3 Data Cleaning Methods In Excel
There are a lot of different ways to clean your data in Excel. 🧹
As you know, clean data isn’t just about not being sloppy.
Your unclean data could go to support a million-dollar decision.
And without transparent data cleaning, you risk not being able to reproduce your work.
📣 So let’s talk about 3 data cleaning methods in Excel:
👉 The Classic - In Classic data cleaning, you apply an Excel filter to a table of data. Then, as you notice errors, you apply filters to each column. Perhaps you use Find / Replace to change some data. After enough changes, you’ll feel like you’ve hit the stopping point of a particular phase. So you copy that worksheet tab over to another and begin a new process of cleaning. This usually involves a lot of copying and pasting.
This method is unfortunately the most common cleaning method. It works great for small tasks and not mission-critical data; for instance, “can you find the average sales of this product real quick for me?” But for larger products, this method is highly error prone. And someone has to write down every step to ensure it’s done correctly each time.
👉 Formula Driven - The Formula driven approach is similar to the previous style, but it employs Excel formulas to drive much of the cleaning. If you use the new Excel formulas, you’ll get a nice degree of transparency. For instance, it’s rather obvious what TEXTJOIN() and UNIQUE() do. But functions like MID() and SUBSTITUTE() (which I always confuse with REPLACE()) are less clear. This method of cleaning will work best for small requests to intermediate / advanced Excel users.
👉 Power Query - This is by far the best data cleaning tool in Excel’s library. Power Query solves a lot of the problems mentioned previously—it keeps a series of transparent steps and its results are easily reproducible. If you do not know any Power Query, I would definitely recommend making it a learning goal. If you have LinkedIn Learning, check out my course: Data Wrangling in Excel with Power Query.

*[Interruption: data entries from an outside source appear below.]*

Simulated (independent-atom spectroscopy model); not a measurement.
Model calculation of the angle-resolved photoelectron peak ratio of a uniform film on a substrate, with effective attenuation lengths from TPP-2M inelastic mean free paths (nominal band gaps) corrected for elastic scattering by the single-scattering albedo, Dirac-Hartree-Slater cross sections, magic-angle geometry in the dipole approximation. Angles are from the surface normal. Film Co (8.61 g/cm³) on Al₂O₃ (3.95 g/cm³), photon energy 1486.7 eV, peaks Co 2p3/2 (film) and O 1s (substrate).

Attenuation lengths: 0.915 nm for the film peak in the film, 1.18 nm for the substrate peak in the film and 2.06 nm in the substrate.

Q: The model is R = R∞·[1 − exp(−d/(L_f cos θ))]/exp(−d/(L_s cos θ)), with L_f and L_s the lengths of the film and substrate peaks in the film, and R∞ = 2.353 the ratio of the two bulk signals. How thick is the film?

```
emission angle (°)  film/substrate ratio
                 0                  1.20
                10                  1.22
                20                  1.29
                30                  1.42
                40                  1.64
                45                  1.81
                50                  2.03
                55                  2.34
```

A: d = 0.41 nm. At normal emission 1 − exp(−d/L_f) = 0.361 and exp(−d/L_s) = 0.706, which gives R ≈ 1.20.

With Power Query, you can employ all manners of data cleaning.
👉 VBA Data Cleaning (BONUS!) - I don’t recommend this method. Lines of VBA code were preferred in the days before Power Query. But today, there is very little justification to use VBA for data cleaning. A clear exception might be if you're competing in the Financial Modeling World Cup and you have a clear vision on how to solve the problem with VBA. But outside of a time sensitive requirement, you should focus all your efforts on Power Query.
The truth is, we don’t discuss data cleaning enough.
Often it’s left to the analyst to use whatever skills they have at their disposal.
For best practices, let’s turn towards Power Query for data cleaning.